We often find the word statistic when we are studying statistics. Lay people are often mistaken about the uses of the words. So, what do statistics and statistic mean? The word “statistics” is derived from the word status (Latin) or statist (Italian), which means political circumstances of a country. In the early years of its development, statistics had the connotation of a collection of facts about a country or its citizens for administrative and political purposes. In order that a good governance took place, the government collected data on the condition of the country’s population. The activity was called a census. At that time the statistics meant “science about the state”. But in subsequent developments, not only statistics has been used to study the states of countries’ populations, but has been used more widely. Sir R. A. Fisher viewed statistics as “the mathematics applied to observational data”.
What is the definition of statistics? (Please note that the word statistics is singular.) Authors of books on statistics have provided various definitions of statistics. Just to mention two of them: Spiegel, a mathematics professor at Rensselaer Polytechnic Institute, in his book “Theory and Problems of Statistics” has described statistics as “the scientific methods for collecting, organizing, summarizing, presenting and analyzing data, as well as drawing valid conclusions and making reasonable decisions on the basis of such analysis.” Lind (1999) has noted that statistics is “the science of collecting, organizing, presenting, analyzing, and interpreting data to assist in making more effective decisions”.
Although various definitions of statistics have been provided in many literatures, in general there are some aspects in common. Statistics, as explained by Spiegel (1981), comprises two phases, i.e. descriptive statistics and inferential/inductive statistics. The former only describes a set of data under study without drawing conclusions about the “larger” set of data that contains it. On the other hand, inferential statistics attempts to draw conclusions about the population based on the sampling results. Because sampling is chancy, there is a certain amount of probability of drawing some false conclusions. Therefore, inferential statistics must be related to the probability theory.
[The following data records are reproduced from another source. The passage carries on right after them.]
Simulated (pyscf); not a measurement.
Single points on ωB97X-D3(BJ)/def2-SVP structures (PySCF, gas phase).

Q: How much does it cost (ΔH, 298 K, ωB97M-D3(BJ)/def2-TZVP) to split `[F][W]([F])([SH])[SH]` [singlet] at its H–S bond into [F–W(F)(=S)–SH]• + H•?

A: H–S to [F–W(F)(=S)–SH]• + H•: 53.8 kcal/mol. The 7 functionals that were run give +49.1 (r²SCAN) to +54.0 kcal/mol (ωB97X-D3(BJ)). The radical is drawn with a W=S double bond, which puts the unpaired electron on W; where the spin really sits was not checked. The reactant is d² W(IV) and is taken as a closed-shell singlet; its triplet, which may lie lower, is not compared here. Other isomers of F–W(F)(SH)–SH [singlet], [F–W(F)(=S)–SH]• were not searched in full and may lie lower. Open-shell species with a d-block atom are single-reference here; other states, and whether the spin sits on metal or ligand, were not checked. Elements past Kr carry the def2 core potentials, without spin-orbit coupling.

Now, what are the meanings of population and sample? The terms often come out when we are talking about methods of collecting data. In general, there are two methods by which we gather data, namely census and sampling. Suppose that you are asked to find the average height of all students enrolled in a university. The first method to accomplish the task is to get a complete list of students registered in the university and then measure the height of all the students on the list (with no exception) and then calculate the average height. Such method is called census. Alternatively, we can make measurements on the height of only a small number of students on the list. Next, based on the the data in hand (and after doing some calculation), we draw the conclusion on the average height of all students enrolled in the university. This method is called sampling. Obviously, census requires more time and resources than sampling. Lind explains the population and sample as follows. “Population is the entire set of individuals or objects of interest or the measurements obtained from all individuals or objects of interest. On the other hand, sample is a portion, or part, of the population of interest.” In the example above, the population is all the students enrolled in the university. After the height data of all students are gathered, they can also be called population. Now, suppose that the sampling method has been carried out and among all the registered students in the university (let’s say 10,000 students), we have measured the height of only 100 students. The 100 height data from this measurement are sample data.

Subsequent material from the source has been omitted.